Delegate Luke Clippinger of the state’s 46th district is at the end of his first term, and hopes that voters will give him a second.
“It was an incredible learning curve,” said Clippinger of his initial experience in Annapolis. “But I think I can point to a lot of real accomplishments.”
The first he mentioned is Jake’s Law, which potentially imposes a one-year prison sentence on those who kill someone as a result of texting or talking on a cell phone while driving.
“Certainly, the press surrounding it has been good,” said Clippinger, a sponsor of the bill that became law last month. “I like to think people will think once or twice about picking up the phone while driving a several-ton pile of metal.” The law was named for 5-year-old Jake Owens, who was killed by a distracted driver, who ended up paying a $1,000 fine.
“[Jake] was playing ‘Super Mario Kart,’” Clippinger said. “The last thing he said to his mom was, ‘Look, I have 42 lives.’”
Clippinger also worked to make protective and peace orders more easily attainable, he said. Prior to the passage of a bill he sponsored, the state required “clear and convincing evidence” in order to hold a final hearing for a protective order. With the passage of House Bill 307, that standard has changed to a “preponderance of evidence.”
In layman’s terms, Clippinger said, that means that those wishing to obtain a protective order in an abusive situation must prove its necessity by a margin of 51 percent (preponderance of evidence) rather than the old standard of 65 percent (clear and convincing evidence).

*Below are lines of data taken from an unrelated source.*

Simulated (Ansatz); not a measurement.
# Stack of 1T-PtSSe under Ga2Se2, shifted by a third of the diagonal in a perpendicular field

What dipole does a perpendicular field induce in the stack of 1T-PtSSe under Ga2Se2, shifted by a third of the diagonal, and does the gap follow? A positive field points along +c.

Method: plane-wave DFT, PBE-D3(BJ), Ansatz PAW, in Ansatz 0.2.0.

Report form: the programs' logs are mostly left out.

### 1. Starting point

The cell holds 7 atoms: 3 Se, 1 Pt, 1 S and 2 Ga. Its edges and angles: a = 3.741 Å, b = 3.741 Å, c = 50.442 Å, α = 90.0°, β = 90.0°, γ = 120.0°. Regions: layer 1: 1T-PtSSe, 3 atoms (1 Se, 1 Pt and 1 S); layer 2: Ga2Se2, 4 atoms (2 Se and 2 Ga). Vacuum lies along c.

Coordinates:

Civil litigation tends to adhere to the “preponderance of evidence” standard, Clippinger added.
“If I can sue you for $1 million, and prove your liable for that million by 51 percent, then you should be able to get a protective order by that standard,” he said.
Clippinger was the House lead on the bill, which was put forward by the lieutenant governor.
The delegate also mentioned his sponsorship of House Bill 781, which concerns “persons in authority” and sexual relationships with minors and has since passed into law.
“Now, it’s not only illegal for a full-time teacher to have sex with a 16- or 17-year-old; now it’s also illegal for part-time teachers and coaches,” he said.
State law generally places the age of consent at 16, but full-time, permanent teachers are prohibited from having sex with their students aged 16 and 17. Prior to the bill’s passage, coaches were prohibited from having sex with their charges, too, but only during times when those teens were actually in the coaches’ care. With the passage of the bill, coaches may not have sex with the 16- and 17-year olds they work with at any time.
Clippinger also points to a wide-ranging gun safety bill passed last year. His main contribution was new regulations concerning lost or stolen firearms, he said.
“If you lose, or someone steals, your handgun, you have to report it in 72 hours,” he said.
An assistant state’s attorney in Anne Arundel County, Clippinger notes that in many shooting investigations, police will approach somebody and say, “Your handgun was used in a murder down the street.”
The response: “Well, I haven’t had that gun in five years.”
“If you can track these guns, then you can help the police,” Clippinger said.
Also with regard to violence, Clippinger organized two community meetings earlier this year in the wake of the home invasion near Patterson Park which resulted in the murder of Kimberly Leto. The first meeting brought Mayor Stephanie Rawlings-Blake and Police Commissioner Anthony Batts before Southeast residents. The second brought State’s Attorney Gregg Bernstein and Secretary of Juvenile Services Sam Abed.
“I was happy to put together those two meetings,” said Clippinger. “I think in a significant way, that really helped refocus the conversation a little bit…Was it perfect? No, we are far from perfect in the criminal justice system. Is there more we can do? You bet.”
Clippinger said that juvenile justice is a likely focus for the next four years, should he be reelected.
“It’s a huge problem,” he said. “It’s poverty; it’s parents; it’s schools; it’s environment–and how you begin to take all that apart.”
He turned the conversation toward gun violence, and how there should be no “good time behavior” in the prison system for those convicted of a gun crime.
“You don’t want to make everything a mandatory minimum sentence, because then you have California,” he added, referencing that state’s crowded prison system. “But we should not be afraid to use incarceration as a tool in those cases where we have people who have guns who shouldn’t have them.”
Clippinger has also worked on legislation concerning property taxes. The Homestead Tax Credit is a tax credit for residents of Baltimore City living in the homes they have purchased. Clippinger was one of a few state lawmakers who pushed for the credit to become transferable–if a resident already taking advantage of the credit purchases and moves into a new home, then he can transfer the value of the tax credit to that new home.
Clippinger was also the lead in the House for legislation paving the way for marriage equality.
“I was really honored to get the lead on that issue,” Clippinger said.
“I like to think that over the past four years, I’ve done things that have a practical impact, and have improved the lives of Marylanders,” he said.